It’s been a busy week in the marketing world, here’s what has caught our eye!
Social media site Twitter is trialling longer character limits to help users “easily express themselves”. Twitter currently limits tweets to 140 characters, but has doubled that to 280 characters for a small group of users. The current character limit was “a major cause of frustration” for some users, the firm said in a blog post. But it’s decision to double its character limit to 280 has not been received with universal acclaim. Even – make that especially – on Twitter. Not every Twitter user will have access to the new character limit just yet. In a social divide, Twitter has selected only a small number of accounts to test the new long tweet feature. And in a matter of seconds, Twitter users inevitably took to Twitter to quip with the much wordier messages.
Facebook has climbed the ranks to become the world’s eighth most valuable brand, breaking into the top 10 for the first time. The results are part of Interbrand’s 18th annual Best Global Brands report, which has been released this week. The report shows technology is the dominant sector, with tech giant Apple securing the highest rank as the world’s most valuable brand for the fifth year running, while Google retains its second place for the fifth year in a row. The top 100 brands have a combined total value of $1,872bn, an increase of 4.2% from 2016. Apple’s brand value grew by 3% to $184.2bn, and Google’s brand value increased by 6% to $141.7bn. Microsoft has traded places with Coca-Cola and secured the third highest ranking and is one of just 16 brands to achieve double-digit growth. Coca-Cola is at number four, followed by Amazon, Samsung, Toyota, Facebook, Mercedes-Benz and IBM.
A set of jargon-busting guides that teach children about their rights on social media sites has been published. Children’s Commissioner Anne Longfield said Facebook, Instagram, Snapchat, WhatsApp and YouTube had “not done enough” to clarify their policies. She simplified the websites’ terms and conditions with privacy law firm Schillings. But Instagram said the simplified version of its terms contained “a number of inaccuracies”. The slimmed-down guides are a response to the Commissioner’s Growing Up Digital report, which found that most children do not understand the agreements they sign when they create social media accounts.

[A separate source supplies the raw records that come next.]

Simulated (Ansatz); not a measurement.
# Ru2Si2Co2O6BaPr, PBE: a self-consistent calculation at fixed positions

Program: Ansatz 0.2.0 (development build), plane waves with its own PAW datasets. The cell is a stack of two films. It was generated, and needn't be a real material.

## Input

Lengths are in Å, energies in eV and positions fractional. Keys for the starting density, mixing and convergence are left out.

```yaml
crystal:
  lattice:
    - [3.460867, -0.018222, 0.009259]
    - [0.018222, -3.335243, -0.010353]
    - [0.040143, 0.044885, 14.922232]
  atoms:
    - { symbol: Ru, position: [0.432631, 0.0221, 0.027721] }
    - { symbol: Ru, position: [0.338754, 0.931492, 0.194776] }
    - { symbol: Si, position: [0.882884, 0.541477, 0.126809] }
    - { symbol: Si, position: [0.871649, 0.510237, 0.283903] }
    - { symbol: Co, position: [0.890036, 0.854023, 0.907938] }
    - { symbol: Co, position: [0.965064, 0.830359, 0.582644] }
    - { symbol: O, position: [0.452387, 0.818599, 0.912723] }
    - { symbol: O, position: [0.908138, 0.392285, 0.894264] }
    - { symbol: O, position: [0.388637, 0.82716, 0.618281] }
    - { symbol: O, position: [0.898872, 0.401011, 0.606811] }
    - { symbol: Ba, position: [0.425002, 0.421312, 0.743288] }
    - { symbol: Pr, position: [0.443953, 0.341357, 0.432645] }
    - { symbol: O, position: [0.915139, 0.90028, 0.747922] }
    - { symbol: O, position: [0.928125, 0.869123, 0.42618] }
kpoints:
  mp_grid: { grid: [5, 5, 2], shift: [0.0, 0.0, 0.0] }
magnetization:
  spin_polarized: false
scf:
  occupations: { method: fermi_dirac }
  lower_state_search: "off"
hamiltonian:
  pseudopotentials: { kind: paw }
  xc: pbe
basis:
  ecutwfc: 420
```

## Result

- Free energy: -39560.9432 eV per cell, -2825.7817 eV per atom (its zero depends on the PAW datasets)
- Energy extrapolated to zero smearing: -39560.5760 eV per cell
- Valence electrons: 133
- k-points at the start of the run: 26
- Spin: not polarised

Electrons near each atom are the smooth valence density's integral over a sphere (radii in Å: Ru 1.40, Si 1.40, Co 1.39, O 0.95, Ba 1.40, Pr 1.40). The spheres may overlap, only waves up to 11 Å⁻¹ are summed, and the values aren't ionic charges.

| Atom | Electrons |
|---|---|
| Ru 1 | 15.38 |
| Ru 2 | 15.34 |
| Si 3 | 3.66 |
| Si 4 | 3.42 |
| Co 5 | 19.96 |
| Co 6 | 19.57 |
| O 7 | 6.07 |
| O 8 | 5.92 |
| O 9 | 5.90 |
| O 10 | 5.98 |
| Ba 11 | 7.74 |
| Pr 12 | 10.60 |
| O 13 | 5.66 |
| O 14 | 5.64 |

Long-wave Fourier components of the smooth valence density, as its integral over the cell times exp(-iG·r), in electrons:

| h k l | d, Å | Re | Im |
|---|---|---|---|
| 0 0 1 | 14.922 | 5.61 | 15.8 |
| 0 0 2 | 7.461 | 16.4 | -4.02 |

Instagram has a new solution to halt abuse from online trolls: filter them out. The photo and video sharing app rolled out a new feature the week called “Comment Controls” that allows users with public accounts to block certain accounts from commenting on their posts. Users will be able to limit comments to certain groups of people, such as people you follow and/or your followers, while preventing the rest from having access to the comment section. Even if you have a private account, you can also block specific accounts who follow you from commenting on your posts. Additionally, a feature launched in June that blocks certain offensive language in English has now been expanded to Arabic, French, German and Portuguese. Instagram in a blog post said that the filter will “improve over time, enabling the community’s experience of sharing to improve as well.”
YouTube is launching a range of new tools for advertisers as it looks to convince more marketers to spend their budgets on the video platform and put the brand safety controversy behind it. As Advertising Week New York kicks off, YouTube is courting brands with updates that it claims will make advertising on the platform more relevant and personalised, and make it easier to measure their offline impact. The first update brings ‘Custom Affinity Audiences’ to YouTube, meaning brands can use intent signals from search or the types of apps users have downloaded to make their video ads more effective. So, for example, a consumer that searches for local ski resorts could see an ad for ski clothes on YouTube. It claims that in tests the change drove 20% higher ad recall and 50% higher brand awareness.